At Hong Kong Disneyland, the fairy tale just got a reality check.
The theme park posted a net loss of $19 million in fiscal 2015 (which ended in September), according to a new report this week by the Hong Kong government, a part owner of the resort. A decreasing number of mainland Chinese visitors as well as “overall market condition and sentiment” were to blame, the report said.
More difficult days may be on the horizon. The Shanghai Disney Resort is scheduled to open in June, sparking concerns that mainland Chinese, who make up more than 40% of the visitors at Hong Kong Disneyland, will opt for a closer-to-home experience.
Disney executives have stood by their decision to open two parks.
Despite Disney’s optimism, the numbers in this week’s report offer a sobering picture:
- Visits are down: Hong Kong Disneyland received 6.8 million visitors in 2015, 9% fewer than in 2014.

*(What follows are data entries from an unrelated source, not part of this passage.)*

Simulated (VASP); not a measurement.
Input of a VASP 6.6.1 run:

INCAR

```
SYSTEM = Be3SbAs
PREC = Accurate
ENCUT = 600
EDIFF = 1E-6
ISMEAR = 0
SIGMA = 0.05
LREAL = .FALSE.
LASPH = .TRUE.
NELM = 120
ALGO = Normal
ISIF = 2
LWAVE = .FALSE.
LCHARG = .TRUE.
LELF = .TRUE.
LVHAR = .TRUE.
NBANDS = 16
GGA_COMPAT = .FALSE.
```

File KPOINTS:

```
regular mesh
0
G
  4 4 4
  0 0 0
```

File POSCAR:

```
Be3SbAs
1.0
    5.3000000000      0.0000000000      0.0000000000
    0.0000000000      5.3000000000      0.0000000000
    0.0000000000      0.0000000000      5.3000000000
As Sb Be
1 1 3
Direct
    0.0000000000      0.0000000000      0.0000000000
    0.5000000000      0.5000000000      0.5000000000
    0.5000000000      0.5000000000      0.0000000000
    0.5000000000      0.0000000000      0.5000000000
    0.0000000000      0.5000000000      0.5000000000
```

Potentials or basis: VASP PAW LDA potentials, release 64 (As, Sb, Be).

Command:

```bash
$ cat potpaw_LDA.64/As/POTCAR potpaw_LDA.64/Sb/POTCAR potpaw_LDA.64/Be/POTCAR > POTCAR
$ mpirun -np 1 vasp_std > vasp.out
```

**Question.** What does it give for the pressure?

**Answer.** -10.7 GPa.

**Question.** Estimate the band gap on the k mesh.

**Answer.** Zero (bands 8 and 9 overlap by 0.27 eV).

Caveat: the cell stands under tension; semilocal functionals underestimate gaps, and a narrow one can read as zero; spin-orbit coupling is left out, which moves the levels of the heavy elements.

- Mainlanders are staying away: In the fiscal year of 2015, mainland visitors accounted for 41% of total attendance, down from 48% in the previous fiscal year.
- Revenue is dropping: Hong Kong Disneyland’s total revenue in fiscal 2015 was $655 million, a year-on-year decrease of 6%.
- Profit is off: Fiscal 2015 also recorded a net loss of $19 million, as compared to a profit of $43 million in fiscal 2014.
- Hotel rooms are emptier: Hotel occupancy dropped from 93% in fiscal 2014 to 79% last year.
“In view of the intensifying competition in the region, and the opening of the Shanghai Disney Resort in June this year, the Hong Kong Disneyland has planned a series of developments in the pipeline in order to give full play to its international features, and maintain its distinctiveness and competitiveness,” the report said.
Iron Man, apparently, has a new rescue mission ahead.
Xu and Liu are special correspondents.